Chapter Six of N. T. Wright's How God Became King, "The Launching of God's Renewed People," begins his discussion of the Church. As is to be expected from the title, this chapter builds on the earlier chapters that presented Wright's "Old Testament" narrative, his "Story of Israel." As the chapter title makes clear, in Wright's "narrative" the Church is viewed as the "renewed" people of God: Israel renewed. Israel, in Wright's narrative, was already "God's people" long centuries before the gospels were ever written. But Israel had gone/been sent into exile in Babylonia and, despite Israel's return to Jerusalem and the rebuilding of the Temple, Israel had never truly escaped from a state of exile from God--as proved by the fact that Israel was still under foreign/Gentile domination. Thus, by this account there was no need for a "people of God"--there already was a people of God and it had been in existence for many centuries. Rather, the need was for a "renewal" of the already existing "people of God." And so it was Jesus' mission, according to Wright, to launch the Church as God's Renewed People with "Israel's God" as king (38).

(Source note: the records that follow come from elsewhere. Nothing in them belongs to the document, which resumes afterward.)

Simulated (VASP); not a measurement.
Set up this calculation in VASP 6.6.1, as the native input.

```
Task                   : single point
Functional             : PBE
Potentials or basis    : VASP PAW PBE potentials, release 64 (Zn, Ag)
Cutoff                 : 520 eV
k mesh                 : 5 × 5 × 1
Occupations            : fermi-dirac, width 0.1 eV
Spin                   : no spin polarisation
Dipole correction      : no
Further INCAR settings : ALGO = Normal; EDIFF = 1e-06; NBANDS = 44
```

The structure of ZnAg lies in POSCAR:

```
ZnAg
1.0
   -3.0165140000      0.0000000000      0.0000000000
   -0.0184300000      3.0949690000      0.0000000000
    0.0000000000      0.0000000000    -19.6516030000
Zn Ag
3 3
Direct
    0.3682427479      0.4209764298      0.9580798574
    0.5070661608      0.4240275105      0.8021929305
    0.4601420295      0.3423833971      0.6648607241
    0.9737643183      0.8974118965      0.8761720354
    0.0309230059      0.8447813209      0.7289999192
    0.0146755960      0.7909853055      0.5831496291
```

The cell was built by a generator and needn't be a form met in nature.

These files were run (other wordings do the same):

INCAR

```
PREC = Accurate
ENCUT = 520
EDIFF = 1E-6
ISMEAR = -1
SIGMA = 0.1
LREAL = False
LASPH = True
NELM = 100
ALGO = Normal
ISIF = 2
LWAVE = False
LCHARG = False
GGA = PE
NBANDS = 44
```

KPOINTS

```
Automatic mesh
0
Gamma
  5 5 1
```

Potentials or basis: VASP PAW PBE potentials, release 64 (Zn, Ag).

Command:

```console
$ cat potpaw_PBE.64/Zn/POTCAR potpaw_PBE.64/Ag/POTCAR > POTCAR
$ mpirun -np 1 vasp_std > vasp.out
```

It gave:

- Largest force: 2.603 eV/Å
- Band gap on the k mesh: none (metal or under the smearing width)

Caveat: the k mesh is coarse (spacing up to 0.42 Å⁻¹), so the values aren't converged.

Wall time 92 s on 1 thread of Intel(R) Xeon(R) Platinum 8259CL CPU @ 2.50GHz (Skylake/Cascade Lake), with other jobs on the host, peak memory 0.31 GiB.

Problems with Wright's narrative begin just from his choice of words. If God's "Renewed People" is to be "Israel Renewed," then the Church should look something like the "Old Israel." Which is to say, a "renewal," by its very nature, must resemble what came before in its essentials--that is, if "renewal" is to have any real meaning beyond an appeal to unreflective sloganeering. The problem is that Wright continually shifts between the two words, "renewal" and "new," as if they meant the same thing. Certainly, something new can maintain some sort of continuity with the past, but for something to be new rather than a "renewal" there must be real change from the past. Wright cannot have it both ways: either the Church is a renewal of Israel--in which case it must be in its essence the same as "Old Israel"--or it is something essentially new. And in that case there must be a real change, a real difference between Israel and the Church.
To support his narrative of renewal Wright must resort to some questionable assertions, assertions which he doesn't feel called upon to justify or, alternatively, to unpack in adequate detail. For example, Wright flatly asserts: "The early Christians believed that Jesus was Israel's Messiah ..." Yet, it is everywhere apparent that Jesus--the Christ/Messiah--was not in fact a Messiah in any sense that was readily recognizable by most of his contemporaries: he was not a national king come to restore Israel to earthly power as an ethnic entity. Of course it is the claim of all the evangelists that Jesus was, is, in fact God's Anointed One (Messiah). Nevertheless, it was the task of Jesus--and later his disciples--to convince those contemporaries that Jesus was, is, the Messiah despite the patent fact that the Israelite scriptures had led the Jews to expect a very different Messiah: a Messiah who conformed to the ordinary understanding of the word within Israelite culture. Jesus' fellow Jews weren't just being totally obtuse--there were reasons why they--as well as Jesus' own disciples--needed to be convinced, and those reasons can be found in the Israelite scriptures themselves: their assurances that Israel as an ethnic entity was uniquely chosen, that it would become a powerful earthly kingdom, dominating the hated Gentiles.